Docs » Example APM root cause investigation

Example APM root cause investigation 🔗

The following example illustrates how Splunk APM helps you quickly narrow in on the root cause of an incident. These are some characteristics of the example:

  • There is a high error rate on an endpoint

  • The endpoint is in a service with inbound and outbound dependent services

  • Services run in a containerized infrastructure

Step 1. Identify a service with a high error rate 🔗

You just received a high error rate alert on the /checkout endpoint for the api service. From the alert notification, select Troubleshoot to navigate directly to troubleshooting in Splunk APM. The time, service, endpoint, and environment context carries over.

In the service map, the circle inside the api:/checkout endpoint has hashed lines, which indicates that the error is rooted in another service.

Since you are investigating a high error rate issue, click the Requests and Errors card to get more insights. View information about error sources in an error stack. An error stack identifies the full path of the error. In this example, there is one error stack, identified by the name of the service the error is rooted in: payment.

Step 2. View inbound and outbound dependencies 🔗

Click the payment error stack to see the full error path. The errors originate in the payment service and affect the api service.

Filter on the whole path. To do so, double-click the checkout service and then on the payment service. The circle inside the payment service is solid, which indicates that the error originates with that service. This is also known as a root-cause error.

Step 3. Use span tags to pinpoint an issue 🔗

Use span tags to determine whether there are any trends in the errors that originate from the payment service. Top tags in error spans surfaces the indexed tags that have the highest error count in the selected service (payment). The problem is with a particular Kubernetes node named node6. Every request associated with node6 results in an error.

Let’s explore further. From the Breakdown drop-down menu in the service map, select kubernetes_node to validate that the issue is only with node6.
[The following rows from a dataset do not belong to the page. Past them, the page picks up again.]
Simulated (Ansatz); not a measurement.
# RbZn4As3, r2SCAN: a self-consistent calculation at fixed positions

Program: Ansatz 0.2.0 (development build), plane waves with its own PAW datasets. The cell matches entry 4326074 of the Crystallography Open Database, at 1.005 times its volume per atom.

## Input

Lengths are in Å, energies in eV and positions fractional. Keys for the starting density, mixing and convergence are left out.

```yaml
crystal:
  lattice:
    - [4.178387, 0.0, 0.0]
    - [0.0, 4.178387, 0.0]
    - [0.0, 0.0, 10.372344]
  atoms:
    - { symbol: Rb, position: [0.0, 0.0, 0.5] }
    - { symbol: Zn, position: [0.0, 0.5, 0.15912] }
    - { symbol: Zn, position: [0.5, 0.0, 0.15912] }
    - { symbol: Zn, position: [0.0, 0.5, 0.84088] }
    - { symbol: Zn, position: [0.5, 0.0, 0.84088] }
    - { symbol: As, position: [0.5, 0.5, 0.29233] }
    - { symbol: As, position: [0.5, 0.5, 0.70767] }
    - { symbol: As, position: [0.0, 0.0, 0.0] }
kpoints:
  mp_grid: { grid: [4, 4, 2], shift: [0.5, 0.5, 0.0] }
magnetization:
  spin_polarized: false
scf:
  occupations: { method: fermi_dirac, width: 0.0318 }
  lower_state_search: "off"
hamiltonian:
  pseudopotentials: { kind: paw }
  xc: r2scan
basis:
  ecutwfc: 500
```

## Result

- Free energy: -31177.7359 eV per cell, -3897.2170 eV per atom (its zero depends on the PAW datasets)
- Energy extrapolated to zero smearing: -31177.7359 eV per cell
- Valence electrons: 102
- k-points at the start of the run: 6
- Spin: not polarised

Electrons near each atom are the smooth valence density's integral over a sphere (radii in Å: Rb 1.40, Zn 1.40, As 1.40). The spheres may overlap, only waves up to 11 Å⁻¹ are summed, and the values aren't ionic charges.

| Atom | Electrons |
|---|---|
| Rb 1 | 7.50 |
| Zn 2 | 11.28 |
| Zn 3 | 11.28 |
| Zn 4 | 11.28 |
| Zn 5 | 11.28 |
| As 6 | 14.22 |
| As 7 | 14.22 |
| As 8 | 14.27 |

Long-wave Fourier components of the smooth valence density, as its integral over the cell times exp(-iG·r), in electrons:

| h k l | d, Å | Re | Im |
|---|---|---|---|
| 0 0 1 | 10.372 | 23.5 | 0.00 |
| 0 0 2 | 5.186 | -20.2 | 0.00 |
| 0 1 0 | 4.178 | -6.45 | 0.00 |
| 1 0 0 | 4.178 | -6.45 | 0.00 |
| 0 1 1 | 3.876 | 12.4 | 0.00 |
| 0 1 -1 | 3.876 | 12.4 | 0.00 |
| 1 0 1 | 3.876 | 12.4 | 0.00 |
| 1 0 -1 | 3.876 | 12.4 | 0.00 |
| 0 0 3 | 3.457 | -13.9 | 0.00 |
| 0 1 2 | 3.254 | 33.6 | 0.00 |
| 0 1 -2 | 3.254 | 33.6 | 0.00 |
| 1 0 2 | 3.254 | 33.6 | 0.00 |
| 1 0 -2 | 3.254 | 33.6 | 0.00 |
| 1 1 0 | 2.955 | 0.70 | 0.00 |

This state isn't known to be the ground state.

Next, you want to find out if there are issues with node6 you can investigate further. Select tenant from the Breakdown drop-down menu to see whether different tenants in the same node experience the same issue. In this case, gold, platinum, and silver are all having the same issue. This can indicate the issue is at the infrastructure level.

Step 4. Drill down into an example trace 🔗

Now, let’s look at an example trace. Click on a point that corresponds with high errors in the Request Rate chart to display a list of example traces to choose from. Click a trace ID to see the trace.

Click on /payment/execute, the most downstream span with errors, to display the metadata on that span. You can see all the tags, including the kubernetes_node tag, that the problematic endpoint is running on. It’s starting to seem like the issue is with the node itself.

Step 5. Investigate the infrastructure 🔗

Let’s explore what’s going on with node6 by navigating to the Kubernetes Navigator. In the node details, you can see the containers running in node6. Notice that a container named robot is taking approximately 90% of memory in this node, which puts memory pressure on the payment pod. Click robot to open the sidebar and drill down to details without losing context. In this case, the container has no memory limit, which is probably why it is using all of the memory on this node.

It looks like a “noisy neighbor” is putting memory pressure on the pod the payment service is running in, causing errors that then propagate all the way upstream to the api service. To address the incident, you probably want to enforce a memory limit on the robot container.